Introduction

Theoretically speaking, an optical fiber with a circular core has no birefringence, and the polarization state in such an optical fiber does not change during propagation. In reality, however, a small amount of birefringence is always present in an optical fiber due to external perturbations (load, bend, etc…) or manufacturing imperfection. Such birefringence is inherently random, and thus causes random power coupling between two polarization modes (polarization crosstalk) in an optical fiber. The output polarization state, therefore, becomes unpredictable and also varies with time.

A Polarization-Maintaining Fiber (PM Fiber, PMF) maintains two polarization modes by intentionally inducing uniform birefringence along the entire fiber length, thereby prohibiting random power coupling between two polarization modes. Examples of PMFs are schematically shown in Figure 1. Larger birefringence better prohibits the power coupling, and thus is one of the key characteristics for a PMF. A PMF is also called a birefringent fiber.
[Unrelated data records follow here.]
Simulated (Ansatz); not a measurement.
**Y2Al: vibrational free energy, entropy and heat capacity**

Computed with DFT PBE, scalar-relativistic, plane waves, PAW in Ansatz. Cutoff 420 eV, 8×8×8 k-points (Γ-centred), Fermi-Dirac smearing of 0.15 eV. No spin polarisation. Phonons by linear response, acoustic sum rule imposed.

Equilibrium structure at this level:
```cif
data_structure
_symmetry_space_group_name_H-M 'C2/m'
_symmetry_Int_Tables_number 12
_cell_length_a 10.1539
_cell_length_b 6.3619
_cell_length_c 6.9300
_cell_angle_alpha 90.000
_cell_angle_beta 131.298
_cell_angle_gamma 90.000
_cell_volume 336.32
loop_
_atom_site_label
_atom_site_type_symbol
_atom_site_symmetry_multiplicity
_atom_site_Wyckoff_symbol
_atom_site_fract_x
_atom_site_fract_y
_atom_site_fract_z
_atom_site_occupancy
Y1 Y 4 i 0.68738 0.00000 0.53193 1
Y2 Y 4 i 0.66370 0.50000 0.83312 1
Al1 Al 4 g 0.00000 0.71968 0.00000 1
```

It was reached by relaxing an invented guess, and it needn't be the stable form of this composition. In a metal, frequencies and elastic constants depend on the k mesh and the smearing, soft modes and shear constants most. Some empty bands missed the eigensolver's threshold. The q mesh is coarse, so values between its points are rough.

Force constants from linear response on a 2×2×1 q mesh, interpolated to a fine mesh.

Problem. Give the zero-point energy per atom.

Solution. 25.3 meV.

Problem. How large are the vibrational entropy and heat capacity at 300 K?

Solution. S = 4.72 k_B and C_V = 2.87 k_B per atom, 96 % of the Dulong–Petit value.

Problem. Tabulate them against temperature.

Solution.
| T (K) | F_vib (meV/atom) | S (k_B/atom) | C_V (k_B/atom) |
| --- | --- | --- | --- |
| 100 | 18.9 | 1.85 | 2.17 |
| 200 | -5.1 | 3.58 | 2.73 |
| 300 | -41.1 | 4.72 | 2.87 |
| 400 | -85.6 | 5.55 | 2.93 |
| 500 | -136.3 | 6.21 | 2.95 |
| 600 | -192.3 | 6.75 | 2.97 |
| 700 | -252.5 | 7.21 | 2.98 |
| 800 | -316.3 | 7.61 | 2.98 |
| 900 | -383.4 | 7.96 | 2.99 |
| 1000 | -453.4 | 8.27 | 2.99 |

Figure 1: Schematic of PMFs.
(Non PMF is also shown for comparison.)

Birefringence can be induced by introducing twofold (or less) rotational symmetry, either in the refractive-index profile or in the stress distribution. The former is called form birefringence and the latter is stress birefringence. PMFs are an essential device for guiding polarized light, and various types of PMFs are used for optical communication, fiber lasers, and fiber sensors, etc .

NOTE: This article only deals with a linearly birefringent PMF, in which two linear (i.e. x- and y-) polarization states are maintained. This is the most common form of PMF, and it is well accepted to call this type of fiber simply a PMF.

Form birefringence

Form birefringence originates from a vector electromagnetic effect in optical fibers possessing twofold (or less) rotational symmetry . The simplest way to introduce twofold rotational symmetry in the refractive-index profile is making the shape of the core elliptical . An example of elliptical core fiber is shown in Figure 2.

Figure 2: Cross section of elliptical core PMF.
(FiberLabs ZSF-2.2×5.5/125-N-PM ZBLAN fluoride fiber)

Stress birefringence

Stress birefringence in optical fibers is thermally induced . Figure 3 schematically shows an example of PMF based on stress birefringence, most commonly known as PANDA(*) fiber or Bow-Tie fiber . The fiber has two stress-applying parts which are positioned on both sides of the core and have a thermal expansion coefficient different from the rest of the fiber. The stress-applying parts change volume at a different rate compared to the other part of the fiber when the fiber cools down to the room temperature after fiber drawing; this induces a large stress into the core of the fiber.

(*) “PANDA” stands for Polarization-maintaining AND Absorption reducing, and also is named after its similarity to panda bear.

 

Figure 3: Schematic of PANDA and Bow-Tie fiber.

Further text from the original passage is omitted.